From Bugzilla Helper: User-Agent: Mozilla/5.0 (X11; U; Linux i686; en-US; rv:1.7.8) Gecko/20050524 Fedora/1.0.4-4 Firefox/1.0.4 Description of problem: I originally posted this under bug #162326, but was told this is an LDAP related problem so I'm posting here. The problem is nscd is crashing when using LDAP for NSS lookups. This same configuration worked under FC3. I'm attaching full gdb stack trace and valgrind output. Also, /proc IS mounted and I'm not sure why valgrind is complaining about /proc/self/maps. Version-Release number of selected component (if applicable): nss_ldap-234-4 How reproducible: Always Steps to Reproduce: 1. configure nsswitch.conf for LDAP support as follows: $ grep ldap /etc/nsswitch.conf passwd: files ldap shadow: files ldap group: files ldap services: files ldap protocols: files ldap rpc: files ldap ethers: files ldap netgroup: files ldap aliases: files ldap 2. setup ldap.conf 3. start nscd Actual Results: nscd segfaults Additional info:
Created attachment 116493 [details] gdb stack trace
Created attachment 116494 [details] valgrind --db-attach=no --tool=memcheck --error-limit=no nscd -d
Same problem, no Xen though, but the rest of the config is the same.
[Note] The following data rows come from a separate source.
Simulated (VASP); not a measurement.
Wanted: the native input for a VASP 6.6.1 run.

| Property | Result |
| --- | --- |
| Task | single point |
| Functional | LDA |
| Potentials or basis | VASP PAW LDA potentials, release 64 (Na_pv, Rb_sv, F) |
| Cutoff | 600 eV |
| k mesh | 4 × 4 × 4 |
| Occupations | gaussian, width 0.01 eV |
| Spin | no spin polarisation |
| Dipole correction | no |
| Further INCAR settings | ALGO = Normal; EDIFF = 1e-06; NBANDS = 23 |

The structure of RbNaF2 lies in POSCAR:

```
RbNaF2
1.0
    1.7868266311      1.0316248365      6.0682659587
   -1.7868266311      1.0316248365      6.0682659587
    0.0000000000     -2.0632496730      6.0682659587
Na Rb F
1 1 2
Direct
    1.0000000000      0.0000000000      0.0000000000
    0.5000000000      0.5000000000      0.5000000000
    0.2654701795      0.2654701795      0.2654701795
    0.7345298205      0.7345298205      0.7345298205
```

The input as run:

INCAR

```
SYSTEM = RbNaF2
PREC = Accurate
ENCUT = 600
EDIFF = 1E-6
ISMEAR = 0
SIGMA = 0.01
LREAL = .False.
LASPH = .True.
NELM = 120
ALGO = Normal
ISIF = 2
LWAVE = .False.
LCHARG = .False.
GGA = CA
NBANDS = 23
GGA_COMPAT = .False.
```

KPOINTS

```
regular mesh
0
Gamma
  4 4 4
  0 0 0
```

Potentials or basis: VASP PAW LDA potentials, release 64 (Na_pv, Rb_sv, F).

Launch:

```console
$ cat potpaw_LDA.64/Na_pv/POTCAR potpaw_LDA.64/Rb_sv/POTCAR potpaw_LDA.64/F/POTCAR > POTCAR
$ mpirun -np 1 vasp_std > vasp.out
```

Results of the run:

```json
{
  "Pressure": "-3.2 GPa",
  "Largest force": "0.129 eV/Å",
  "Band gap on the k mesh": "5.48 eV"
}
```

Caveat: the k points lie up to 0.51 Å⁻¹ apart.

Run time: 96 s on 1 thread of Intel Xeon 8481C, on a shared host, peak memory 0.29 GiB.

Created attachment 117063 [details] gdb stack trace This is my gdb trace. Looks similar to Dan's.
I also added a reference to the GCC bug which seems to be at the root of this problem. Remove it if it's not the case.
*** Bug 162326 has been marked as a duplicate of this bug. ***
After the upgrade to glibc-2.3.5-10.2 the situation is better. nscd dies two or three times per day only.
After updating glibc and nscd to 2.3.5-10.3, everything has been stable for the last month. Not a single crash or restart required. It looks fixed to me.
Same here.
Closing because bug has remained in NEEDINFO state without reply for a long period of time. Note that FC3 and FC4 are supported by Fedora Legacy for security fixes only. Please install a still supported version and retest. If it still occurs on FC5 or FC6, please reopen and assign to the correct version. Otherwise, if this a security issue, please change the product to Fedora Legacy. Thanks, and we are sorry that we did not get to this bug earlier. This bug was originally filed against a much earlier version of Fedora Core, and significant changes have taken place since the last version for which this bug is confirmed. Closing because previous comments imply that it's been fixed.